There’s a strange and quite frankly farcical notion that in the ‘good old days’ everyone held hands until after marriage and promiscuity was something which only happened in the shadows. Sure, your gender and social class had a huge bearing on your ability to ‘play the field’, but it wasn’t the be all and end all. Arthur Schnitzler knew when he penned La Ronde in 1897 that it would cause a scandal. And when the play was eventually first performed in public in 1920, controversy was precisely what it delivered. On returning to France on 1950, it was the first text Max Ophüls chose to adapt.
Roll up, roll up, for the master of ceremonies (Anton Walbrook) is here to escort you on his merry-go-round of intimate encounters. The setting is Vienna in 1900. We start with a prostitute (Simone Signoret) who takes a soldier (Serge Reggiani) under a bridge. He in turn takes a fancy to a chambermaid (Simone Simon) at a dancehall who happily submits to his charms. The circle is complete when the tenth story arrives back where we began.

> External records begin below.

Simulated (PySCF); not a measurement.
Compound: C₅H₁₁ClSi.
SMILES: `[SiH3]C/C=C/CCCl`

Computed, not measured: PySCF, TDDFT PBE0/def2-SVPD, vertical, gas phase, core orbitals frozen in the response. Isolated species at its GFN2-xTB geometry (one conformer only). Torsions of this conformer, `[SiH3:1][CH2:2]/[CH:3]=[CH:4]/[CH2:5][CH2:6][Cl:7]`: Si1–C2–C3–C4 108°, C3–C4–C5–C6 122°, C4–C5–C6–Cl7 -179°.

La Ronde is a magical portmanteau piece which is full of charm and personality. Ophüls amasses a stellar French cast, which also includes Danielle Darrieux, Gérard Philipe and Daniel Gélin, who all provide great entertainment. The opening sequence is like a dream and there’s something almost lyrical in the way the story flows. La Ronde is a world of wonder which will put you under its spell.
The newly restored version of La Ronde is released on DVD and Blu-ray by Bluebell Films on 27 May.